Deduplication

From Gentoo Wiki
Jump to:navigation Jump to:search
Resources

Deduplication uses the clone mechanism of a copy-on-write or CoW capable filesystem, a feature that allows to share data of copied but identical files, much like a hardlink until one of the copies actually is written to and thereby changed, i.e. a delayed copy operation and hence the name copy-on-write. If implemented on a block level, only modified blocks are actually stored in the file system, saving space by sharing identical blocks of multiple files.

Copy-on-write (CoW) can be implemented in-band or out-of-band.[1] The later is called deduplication and requires a user application that compares files or blocks and sets the CoW status for identical blocks in the filesystem.

Filesystems

On Linux, only a hand-full of filesystems implement CoW, namely bcachefs, Btrfs, OCFS2 and XFS. The clone ioctl kernel functions were previously private to Btrfs, where CoW deputed on Linux, and moved to the Virtual File System (VFS) layer starting with Linux kernel 4.5 so that any CoW-supporting file system can make use of them.[2] The first additional filesystem to implement CoW was XFS.[3]

Some filesystem tools themselves support deduplication, like the Btrfs subvolumes feature. There are also in-band filesystem options, such as XFS' always_cow sysfs switch.[4]

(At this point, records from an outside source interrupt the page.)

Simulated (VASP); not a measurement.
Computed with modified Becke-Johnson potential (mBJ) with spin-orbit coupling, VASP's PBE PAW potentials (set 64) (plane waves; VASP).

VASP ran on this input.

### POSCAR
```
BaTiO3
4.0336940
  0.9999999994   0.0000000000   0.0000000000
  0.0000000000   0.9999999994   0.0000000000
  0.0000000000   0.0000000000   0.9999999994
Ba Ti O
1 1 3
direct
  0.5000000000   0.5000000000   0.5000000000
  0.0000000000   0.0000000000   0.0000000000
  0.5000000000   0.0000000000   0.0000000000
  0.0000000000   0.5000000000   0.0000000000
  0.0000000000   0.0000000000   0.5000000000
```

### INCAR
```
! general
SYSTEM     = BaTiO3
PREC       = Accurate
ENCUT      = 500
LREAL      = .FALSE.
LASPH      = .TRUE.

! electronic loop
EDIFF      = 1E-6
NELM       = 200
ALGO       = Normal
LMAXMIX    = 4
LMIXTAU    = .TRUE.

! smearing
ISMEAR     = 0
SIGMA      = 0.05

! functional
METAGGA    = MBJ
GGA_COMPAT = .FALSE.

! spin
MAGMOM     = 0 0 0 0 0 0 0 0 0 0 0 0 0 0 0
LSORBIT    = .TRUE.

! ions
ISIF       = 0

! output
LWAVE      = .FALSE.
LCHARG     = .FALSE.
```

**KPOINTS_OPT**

Applications with deduplication support

There are user applications that allow to compare existing files and to deduplicate them, which essentially frees disk space. The most common tools are:


Various tools also support CoW themselves when copying files by using the appropriate Linux syscalls if available:


Applications missing support:

GNU coreutils

Tip
GNU coreutils 9.0 and newer default to --reflink=auto for cp and install.

The most basic way to deduplicate a file is to clone it with cp --reflink. cp is part of the sys-apps/coreutils package. At first the result is almost identical to hardlink, in that both files use the same blocks of data on the storage device, with the major difference that, if one file gets changed on hardlinks, every linked file is changed as well. On clones (deduplicated files) however the other files that use data from the same blocks are preserved and only the changed file, or blocks of that file, are written to the storage, hence the name copy-on-write.

user $cp --reflink=always sourcefile destfile

Unlike hardlinks, changing either destfile or sourcefile will preserve the other. Copy-on-write essentially keeps the files separate while (at least initially) benefiting from the same space advantage as hardlinks do. It is however unclear if the whole file is rewritten in case of a change, or only the changed block (chunk) of an initially deduplicated file, and it heavily depends on how an application implements writing files to disk.

If the filesystem doesn't support copy-on-write (CoW), cp will abort with an error massage. With the --reflink=auto parameter cp will automatically make a regular copy instead when CoW is not available.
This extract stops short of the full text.